As Nobel laureate Amartya Sen last week stepped down as chancellor of the new Nalanda University, which is being revived on the site of the ancient institution in Bihar state, he slammed the government of Indian Prime Minister Narendra Modi for “extraordinarily large” interference in Nalanda and other higher education institutions in the country, accusing the government of jeopardising academic autonomy.

In an outspoken critique of the Indian government to be published next month in the New York Review of Books and an equally outspoken interview in the Times of India newspaper last week, breaking months of public silence on the matter, Sen admitted relations had become troubled between the Bharatiya Janata Party or BJP-led government elected in May 2014 and the governing board of Nalanda University, which seeks to erect a new university on the site of a fifth century institution with financial support from a number of Asian governments and India’s foreign ministry.

“I was certainly ousted from Nalanda,” he told the Times of India. But added it was not a “one-off incident”.

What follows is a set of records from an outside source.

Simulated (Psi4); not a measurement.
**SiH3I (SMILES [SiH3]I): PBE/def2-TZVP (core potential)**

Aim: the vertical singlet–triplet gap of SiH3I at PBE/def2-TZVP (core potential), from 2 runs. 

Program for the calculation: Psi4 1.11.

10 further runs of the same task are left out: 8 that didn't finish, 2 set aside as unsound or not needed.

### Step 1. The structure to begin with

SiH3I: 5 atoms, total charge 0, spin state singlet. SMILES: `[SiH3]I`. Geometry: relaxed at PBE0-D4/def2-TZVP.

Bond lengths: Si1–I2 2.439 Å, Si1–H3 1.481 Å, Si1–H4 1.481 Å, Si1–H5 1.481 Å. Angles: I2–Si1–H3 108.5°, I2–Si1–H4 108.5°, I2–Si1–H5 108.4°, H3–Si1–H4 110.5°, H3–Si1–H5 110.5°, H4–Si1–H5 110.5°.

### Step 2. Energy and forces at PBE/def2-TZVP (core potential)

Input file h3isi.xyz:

“Nothing on this scale of interference has happened before. Every institution where the government has a formal role is being converted into where the government has a substantive role," he said in the interview.

The winner of the Nobel Prize in Economics said in a forthcoming essay for the New York Review of Books he was “not entirely surprised to find that the new government opposed my continuing as chancellor of Nalanda University”.

During elections last year Sen had openly criticised the ruling BJP party and Modi himself for their anti-secular stance, and the rift has proved hard to heal with amid accusations from several politicians in Bihar’s ousted provincial government that Sen was “hounded out” by the new central government.

The previous provincial government of Bihar, where the revived university is situated, strongly backed the university project which it hoped would bring more economic and social development to one of the country’s most backward states.

Stepping down

Sen stepped down as chancellor of the university on 17 July to be replaced by Singapore’s former foreign minister George Yeo, who has been involved in the project from very early on.

Sen said he would not continue, after initially resisting attempts by the Modi government to remove him.

The government tried “to remove me as chancellor, overruling a unanimous decision of Nalanda’s governing board [in January 2015] that I should continue”, he writes for the New York Review of Books.

“While I appreciate the unanimous support [from the Nalanda board], it soon became clear to me that the tension between the government and the governing board of Nalanda over my continuing as chancellor was proving to be a barrier to the work of rebuilding the school. It also became obvious that the government’s hostility would prevent me from being an effective leader.”

Sen subsequently informed the board that he would not accept reappointment when his present term ends this month.

“It is however extremely important to make sure that the academic independence of Nalanda under the new chancellor is respected. The university must not be subjected to partisan political pressure,” he writes.

“Yeo has just accepted the position with the assurance that he will have the independence that will be required for running the university,” Sen writes without saying how that independence will be guaranteed.

Academic independence

However, the larger issue concerns the academic independence of institutions of higher learning, Sen writes.

Some of his criticisms of the government outlined in a five-page letter to the Nalanda governing board in January had previously been leaked to newspapers, when he revealed the government did not want him to continue as chancellor. He now insists he is standing down on principle.

“While it is certainly true that the Modi government is not pleased with the political positions I have taken, the confrontation is ultimately not about personalities. It is about the principles governing public institutions, particularly the importance of academic independence,” Sen writes.

But perhaps more damning, he notes that the government’s pressures on Nalanda are part of a “general pattern of interference in academic leadership across the country”. He points to a number of examples where the present government has interfered with leadership appointments at a number of institutions.

“It is hard not to conclude that the government has difficulty in appreciating the distinction between an autonomous institution supported by the government, using state resources, and an institution under the direct command of the government currently in office,” Sen writes.

“The new government and its allies have been active in trying to impose their own views on many academic institutions, and Nalanda’s academic independence has been under considerable threat over the last year.”

Delays

In addition, Sen said, “the government tried suddenly, without any consultation with the governing board, to make radical changes” in the board’s membership, a move that did not work because the proposed changes violated provisions of the Nalanda University Act passed by the Indian parliament in 2010.

The Indian foreign ministry has denied any intention to remove Sen or defer the renewal of his tenure. But there have been behind-the-scenes grumbling within government about ‘non-resident Indians’ such as Sen and other overseas members of the Nalanda board being involved in such high-profile government-funded projects.

The provincial government of Bihar had backed Sen, but post-election political turmoil in the state, when the previous Bihar government was ousted, made it difficult to assert authority in Sen’s favour in the matter, sources said.